Manuel Castells Talk on the Implications of Networks on Urban Planning

Posted: March 23rd, 2008 | 1 Comment »

In a talk at the Responsive City meeting, Manuel Castells discussed the practices of urban management and design in this current historic moment when 50% of the planet population now lives in cities (South America reaching 80%!). Unlike what futoroligsts predicted communication networks did not kill distances the cities have not disappeared. It lead to new form of urbanism – some call it megacities (Casstells has another word about that) or what Peter Hall and Kathryn Pain refer as Polycentric Metropolis, a cluster of cities and towns, physically separate but intensively networked in a complex spatial division of labor. These new places are represented by networks (like new england, southern california) and they do not have official names. In fact the name are defined by the news and media. For instance local news refer to the “Bay Area” in San Francisco (a region where San Jose is even bigger) and “South Land” in Los Angeles. In these cases, the television market (and how it attracts advertisement) actually defined the place.
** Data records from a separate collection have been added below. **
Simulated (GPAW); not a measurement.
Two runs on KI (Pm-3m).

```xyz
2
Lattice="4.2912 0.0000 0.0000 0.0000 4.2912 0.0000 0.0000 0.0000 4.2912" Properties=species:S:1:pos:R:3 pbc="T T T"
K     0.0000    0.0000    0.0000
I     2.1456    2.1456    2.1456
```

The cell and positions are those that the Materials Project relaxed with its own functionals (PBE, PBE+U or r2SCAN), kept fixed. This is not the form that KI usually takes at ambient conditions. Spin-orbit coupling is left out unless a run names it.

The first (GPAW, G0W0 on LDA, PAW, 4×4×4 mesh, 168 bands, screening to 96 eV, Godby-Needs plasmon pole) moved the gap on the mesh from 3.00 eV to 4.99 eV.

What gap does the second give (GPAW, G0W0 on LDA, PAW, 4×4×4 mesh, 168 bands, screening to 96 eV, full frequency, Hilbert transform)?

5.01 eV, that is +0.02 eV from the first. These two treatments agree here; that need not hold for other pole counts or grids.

Globalization is made of these networks. Each network has a different geographies (movie industry, knowledge production, finance). In some metropolitian areas these networks overlay (e.g. London) and synergies happen at the nodes where theses different networks connect. They form “micro-milieux” where decision making takes place. For instance, the city of Saragossa is currently being integrated to Madrid and Barceona in the same time. As Barcelona made less efforts in interconnecting, apparently Saragossa is becoming absorbed as a spatial node of Madrid.

There is not political authority over these new places (megacities). The expression of people on their major metropolitan areas (see Un point de vue unique sur la ville) reveals that they feel betrayed by their local governments because they favor the management of the flows over the management of the place. It means that the strategy to first get rich by privileging connections to the outside world (investiement in airport, optic networks, convention centers) and then we redistribute the wealth is not well perceived. Saragossa is an excellet example of these tensions between existing in the world and providing basic or good services to citizens.

Castells gives some key pointers that now must be considered in urban planning:

  • connectivity is critical (multi-modal, local and global connectivity)
  • speed and scale create huge environment problems. Technologies make cities grow and do not make them disappear (as also stated by Richard Florida, “the World is Spiky“. On some city maps the freeways are now drawn in green. Therefore, environmental planning should the at the foundation of planning.
  • crisis of political legitimacy. citizen are more distrustful from local governament than the central authorities.
  • the public physical space is really hard to maintain. Some of them, like La Rambla became a theme park where locals are not present anymore (even the mimes and entertainers are foreigners).

and a few implications in the management of these spaces:

  • strengthen of the public space in each of the nucleus
  • aim at congregating people with no specific purposes (serendipty) shopping centers are not public spaces. merchants streets are public spaces
  • metropolitan cities are about building “stations”. For instance, the most innovative places are close to railway stations. We have to think that we must build cities around these nucleuses.
  • density of population creates possibility for stores, business and life emerges (following here the Barcelona Ecologia’s concept of compact mediteranean city)
  • maintain a vibrant immigrant life (letting them to be open the whole night). Like stores owned by Chinese immigrants in Spain.
  • nurture the notion of distributed monumentality. Build spatial signs of recognition, otherwise people don’t know where they are. It can take the form of monumental architecture (whit the same usual suspects designing the monuments (Nouvel, Gehry, Foster, …- cities are divided by serveral architectural agencies). These monuments become signs of indifications are more important than their actual settings.

Relation to my thesis: Even though I do not focus on macro/global issues of the development of networks, I was curious to hear how a leading urban sociologist describes the hybridization of the physical and digital in the city and the type of signals he analysis and how they are transformed in implications for planning and management. From Castells’ talk, it seems that the interface with technologies and networks is still not taught in land use planning and urban design. It once again comforts my feeling that urban space will need researchers with mixed competences in engineering, HCI (call it user experience or interaction design) and urban planning, validating this year’s move to the MIT Department of Urban Studies and Planning.

In relation to the notion of “distributed monumentality” and their necessity as spatial signs of recognition, I believe that the analysis of pervasive user-generated content could reveal the monuments of the city that people use to anchor their data in the space.

“Who’s Your City?,” the world is spiky


One Comment on “Manuel Castells Talk on the Implications of Networks on Urban Planning”

  1. 1 glenn weiss said at 2:38 pm on March 24th, 2008:

    As a writer on public art and public space, I am interested in more information on Castells thoughts as you described below. Do you know which book or text?

    nurture the notion of distributed monumentality. Build spatial signs of recognition, otherwise people don’t know where they are. It can take the form of monumental architecture (whit the same usual suspects designing the monuments (Nouvel, Gehry, Foster, …- cities are divided by serveral architectural agencies). These monuments become signs of indifications are more important than their actual settings.